On Whether They’ve Ever Wanted to Pull Down an Opponent’s Signs

Owens: I would say no. In large part because if somebody from your candidate’s campaign is caught tearing down posters, that reflects poorly on the candidate.

Caldwell: No, I haven’t. It’s criminal activity in some municipalities. Also, while signs can make supporters feel good, there’s not a huge amount of evidence to suggest signs make much of a difference.

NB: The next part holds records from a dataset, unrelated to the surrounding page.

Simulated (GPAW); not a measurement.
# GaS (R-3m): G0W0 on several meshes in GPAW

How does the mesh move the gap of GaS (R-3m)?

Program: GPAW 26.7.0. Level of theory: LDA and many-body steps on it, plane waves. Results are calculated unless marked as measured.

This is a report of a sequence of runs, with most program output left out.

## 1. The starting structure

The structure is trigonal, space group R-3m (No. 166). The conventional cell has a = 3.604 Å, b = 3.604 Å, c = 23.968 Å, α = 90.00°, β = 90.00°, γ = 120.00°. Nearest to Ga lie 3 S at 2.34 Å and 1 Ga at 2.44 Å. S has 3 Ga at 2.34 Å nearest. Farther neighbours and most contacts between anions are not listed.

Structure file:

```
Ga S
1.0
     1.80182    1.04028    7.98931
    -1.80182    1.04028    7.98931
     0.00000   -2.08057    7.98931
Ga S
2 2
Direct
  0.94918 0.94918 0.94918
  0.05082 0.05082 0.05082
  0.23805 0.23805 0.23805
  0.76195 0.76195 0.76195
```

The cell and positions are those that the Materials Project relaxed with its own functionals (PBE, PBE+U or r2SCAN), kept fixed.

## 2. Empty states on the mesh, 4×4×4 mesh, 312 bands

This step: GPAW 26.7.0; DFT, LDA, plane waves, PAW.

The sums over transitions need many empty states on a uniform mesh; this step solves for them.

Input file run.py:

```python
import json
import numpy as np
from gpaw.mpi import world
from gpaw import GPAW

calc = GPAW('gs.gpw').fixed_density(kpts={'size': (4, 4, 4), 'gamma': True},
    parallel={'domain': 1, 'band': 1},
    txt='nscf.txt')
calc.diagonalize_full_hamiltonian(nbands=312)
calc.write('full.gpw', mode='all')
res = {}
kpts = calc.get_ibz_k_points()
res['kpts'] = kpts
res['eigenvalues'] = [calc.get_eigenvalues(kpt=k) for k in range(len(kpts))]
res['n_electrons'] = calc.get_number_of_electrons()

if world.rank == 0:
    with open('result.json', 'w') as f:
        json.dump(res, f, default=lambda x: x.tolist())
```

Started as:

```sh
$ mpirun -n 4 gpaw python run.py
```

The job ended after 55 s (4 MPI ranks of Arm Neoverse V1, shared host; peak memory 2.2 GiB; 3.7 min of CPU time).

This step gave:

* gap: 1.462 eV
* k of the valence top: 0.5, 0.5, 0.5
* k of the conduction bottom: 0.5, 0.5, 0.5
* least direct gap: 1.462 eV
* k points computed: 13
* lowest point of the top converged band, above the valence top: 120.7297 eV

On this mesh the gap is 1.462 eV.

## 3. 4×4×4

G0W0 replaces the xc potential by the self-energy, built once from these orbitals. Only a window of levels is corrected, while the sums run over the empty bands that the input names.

Trujillo: Have I been tempted to tear down signs? I’ve probably done it more than my fair share! There was one election I was working on as a young 20-year-old where, not only did we tear down the signs, but I came up with what I thought was a genius idea: I left the opponent’s signs up, but I super glued a completely different message on them. Because at some point, your trunk gets full and you don’t want to be caught with all this evidence. I’d rather just make a negative message and super glue it onto their sign and then move onto the next sign. That way, if they try to tear it off, it just ruins their sign and they take it down. It makes life a lot easier. 

On Prayer in Politics

Owens: People are definitely praying to win. Primary day and general election day, you are a total bag of nerves, and I’ve witnessed people praying just before the numbers come in, so that’s totally true. 

Trujillo: If your name is on the ballot, it’s probably the most public thing you’ve ever put yourself out there for. You’ve knocked on the doors of potentially hundreds if not thousands of voters. You’ve had a lot of conversations in people’s living rooms and backyards. So, after all of that, yeah, I would pray. I don’t think there’s a single candidate I’ve ever worked with that didn’t pray to whatever God they believe in.

On Who They Were Rooting For

Owens: I think Paul. Even though he isn’t quite ready, I think he’s in it for the right reasons, whereas Tracy has a lot of self-interest in why she is running.

Trujillo: Back in 1999, I was probably rooting for the jock. 

Caldwell: Tracy, of course. Tracy Flick is basically my spirit animal — I think a lot of ambitious women would tell you that. Tracy Flick, as irritating as the Matthew Brodericks of the world may find her, is a very determined person who is willing to work hard and do what needs to be done. It doesn’t win her friends, but she probably takes more flak than she deserves.

In the movie, there’s not a lot to admire in any of the characters. For instance, even if you think Tracy is deserving of victory, she’s obviously kind of an uptight bitch who you wouldn’t want to have a beer with. On the other hand, Paul is probably a person you’d want to have a beer with, and that’s the kind of metric that we often use and that voters are told to use, even though that’s a terrible metric for electing people. That said, likability does matter. If we elect someone who makes people’s skin crawl, they’re not going to be very good at coalition building, so it’s a fine line.

On Voting For Yourself

Owens: Yes, you absolutely should vote for yourself. Every single vote counts, and you wouldn’t be running if you didn’t think you could win. You could really like the other person, but if you voted against yourself, you’re letting down the people who supported you and donated to you. It’s rare that someone would vote against themselves.

Caldwell: Of course you should! If you’re going out and asking other people to give you their money and to give you their time, it’s disloyal to them to not vote for yourself.

Trujillo: I thought it was absurd when Paul thought it was unethical to vote for himself. I mean, if you don’t believe that you are the most qualified person to run for office, you probably shouldn’t run.